Press Release 728

                                  AUSTRALIAN COUNCIL FOR THE DEFENCE OF GOVERNMENT

SCHOOLS

Press Release 728

 

Declining PISA Results linked to

Australia's "misplaced reliance" on parental choice and competition between public and private schools

 

DOGS have always opposed State Aid to private schools because sectarian schools

divide our children,

duplicate facilities,

foster social and economic inequalities, and

affect educational standards.

State Aid to religious schools also contravenes the principle of separation of religion and the State.

Half a century after the re-introduction of State Aid to religious schools the results are becoming blatantly obvious. Research in Australia, England and the United States vindicates the DOGS position.

Australian Research : Falling Behind the International Jones

The latest PISA results, released last year, showed that Australian 15-year-olds are declining in both absolute terms and relative to their international peers.

They are two-and-a-half years behind in maths compared to students in Singapore and one-and-a-half years behind them in science. The latest results from the 2016 Progress in International Reading Literacy Study (PIRLS) will be released on Tuesday.

Why?

A new paper investigating the "unsolved mystery" of worsening test scores, blames Australia's "misplaced reliance" on parental choice and competition between public and private schools may have created the conditions for declining student performance. The paper looks at Australia's "significant decline" in the OECD's Programme for International Student Assessment (PISA) results between 2000 and 2015, but focuses on mathematics because maths scores have dropped more than reading or science. The authors Dr. Leila Morsy from the University of NSW and a academics from Stanford University and the National Research University Higher School of Economics, noted the drift from public schools to publicly subsidised private and Catholic schools, as well as an influx of new immigrants to Australia, as contributing to declining standards.

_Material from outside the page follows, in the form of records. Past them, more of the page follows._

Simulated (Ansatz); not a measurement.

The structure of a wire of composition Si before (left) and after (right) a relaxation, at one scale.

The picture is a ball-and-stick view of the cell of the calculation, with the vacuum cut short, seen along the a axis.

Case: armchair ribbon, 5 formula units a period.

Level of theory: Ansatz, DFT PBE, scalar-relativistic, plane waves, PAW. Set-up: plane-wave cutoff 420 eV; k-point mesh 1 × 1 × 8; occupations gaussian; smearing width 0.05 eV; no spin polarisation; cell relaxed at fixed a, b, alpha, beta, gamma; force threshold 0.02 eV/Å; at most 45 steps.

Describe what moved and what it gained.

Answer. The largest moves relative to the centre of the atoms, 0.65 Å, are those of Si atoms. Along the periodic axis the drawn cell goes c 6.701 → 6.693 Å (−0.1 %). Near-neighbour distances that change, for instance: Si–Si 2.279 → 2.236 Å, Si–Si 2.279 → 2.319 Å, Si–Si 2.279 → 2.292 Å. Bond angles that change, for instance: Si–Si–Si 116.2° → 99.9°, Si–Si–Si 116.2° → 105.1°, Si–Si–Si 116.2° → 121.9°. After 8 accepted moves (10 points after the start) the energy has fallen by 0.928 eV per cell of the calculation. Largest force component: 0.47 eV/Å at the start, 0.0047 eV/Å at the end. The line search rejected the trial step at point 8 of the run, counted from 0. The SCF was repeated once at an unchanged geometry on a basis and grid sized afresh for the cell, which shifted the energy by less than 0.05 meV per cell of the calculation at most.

The paper said an emphasis on choice and competition between public and private schools to improve education "may have created the conditions for declining student performance" because attention is drawn away from teaching improvement strategies, strong school accountability and adequate funding for low-income schools.

It is of further interest to note that in spite of the billions of dollars poured into Catholic schools in particular, the

DOGS note that this was all predictable.

http://www.smh.com.au/national/education/the-clues-that-could-explain-our-falling-pisa-marks-20171204-gzybj1.html

 

The United Kingdom

The privatisation of education in the United Kingdom has been on the conservative – and Labor party agenda for several decades. Subsidisation of private schools gathering pace since 1944, but there has been greater accountability than Australia. However, in recent years the local government administrations of State schools has been undermined by the establishment of autonomous, privatised ‘academies’. These are run by trusts and resemble the Charter schools in the United States. Like private schools in Australia and charter schools in the United States, they are intended to attract members of the aspirational and insecure middle classes.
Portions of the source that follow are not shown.